At 37, our relationship was the longest, albeit unwisest, I’d ever had with a man (and is, in fact, still the longest relationship I’ve ever been in). But the passion I felt went hand-in-hand with feelings of acute loneliness. I’d spent the previous six Christmases by myself, never once getting to wake up on Christmas morning lying next to the man I’d fallen for, and now here I was again. Alone.
Christmas is soul-sappingly miserable when you’re involved with a married man. However much you believe they care for you, it’s their wife they always go back to on this the most magical day of the year.
And the trouble with those agonisingly long 24 hours is that inevitably you end up with too much thinking time. The words from John Lennon’s Happy Xmas, ‘So this is Christmas/And what have you done? Another year over…’ would twirl endlessly around my mind, reminding me that I hadn’t done much. Except that is, wait around for a man who was perfectly happy with his lot. Having his (Christmas) cake and eating it.
Gordon Ramsay attends the 2023 FOX Winter Junket on December 13, 2023 in Los Angeles
That Christmas, all by myself in Los Angeles, time slowed almost to a standstill. My friends had left town with their loved ones and little ones to make precious memories together with their families. Everyone always invites you, but who wants to be a spare wheel on Christmas Day?
Besides, seeing couples together would only underline what I didn’t have: a faithful and committed man who loved me and wanted to be with me. Christmas is about spending time with those you love — a notion I was very much reminded of that year.
Throughout the day there were only so many hours I could reminisce about the clandestine nights Gordon and I had spent together at various swanky hotels in Los Angeles and London.
Too much thinking time meant I was well aware that, no matter how many hotel meet-ups we had, there was never any talk of a future.
I knew, as I dined on a meal-for-one and nursed a glass of Chardonnay, opening a gift my parents had sent over from the UK while watching re-runs of Sex And The City on the TV, that I was kidding myself if I thought next year things would be any different.
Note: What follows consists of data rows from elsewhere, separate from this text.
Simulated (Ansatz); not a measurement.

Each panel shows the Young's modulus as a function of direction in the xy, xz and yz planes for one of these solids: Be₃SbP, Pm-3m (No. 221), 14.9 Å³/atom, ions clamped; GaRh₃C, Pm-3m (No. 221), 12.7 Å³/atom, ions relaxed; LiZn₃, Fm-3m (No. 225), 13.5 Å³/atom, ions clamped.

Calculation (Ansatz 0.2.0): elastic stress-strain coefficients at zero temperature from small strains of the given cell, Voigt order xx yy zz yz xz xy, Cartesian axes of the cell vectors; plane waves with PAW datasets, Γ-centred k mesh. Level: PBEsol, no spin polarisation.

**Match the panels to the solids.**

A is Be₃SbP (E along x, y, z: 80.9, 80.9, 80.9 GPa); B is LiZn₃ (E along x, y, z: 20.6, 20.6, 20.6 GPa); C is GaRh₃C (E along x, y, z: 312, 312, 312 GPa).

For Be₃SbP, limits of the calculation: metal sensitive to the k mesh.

I kept my mobile close to hand and jumped when it rang, but he didn’t call me on Christmas Day itself, as he hadn’t done the six years previously. As the day went by, many emotions coursed through me — sadness, emptiness and anger.
As much as it pains me to admit it, I would regularly indulge in ‘Googling Gordon’ to see where he was. Yes I kept tabs on him — what mistress doesn’t? I’d religiously follow the gossip columnists and bloggers to see where he’d been spotted (and with whom), and if he was on a television programme then I’d make damn sure I watched it. At the very least so I had something to chat about next time we were in touch. Of course falling down the Gordon rabbit-hole for hours (and hours) ultimately only made me feel worse.
I was living a lifestyle I thought I wanted. I was working on television format ideas with a Hollywood production company and I was with a man who made my heart race even if he was very much married. I wanted a life for us — as ‘us’ — and yet the reality was I just got crumbs, glimpses of what that life could be.
There and then, I decided to put my laptop away because no good could come of focussing on what I didn’t have. I vowed never to spend Christmas on my own again. Even if that mean I’d be pulling crackers with just my parents in Wales.
During our on/off relationship, Gordon never asked me what I was doing at Christmas. And I never told him how awful that day always was.
Gordon Ramsay at the ‘Next Level Chef’ launch party, in January 2023
Instead, when he phoned a few days later, I reverted to my bright, cheery persona, joking about when we’d next see one another.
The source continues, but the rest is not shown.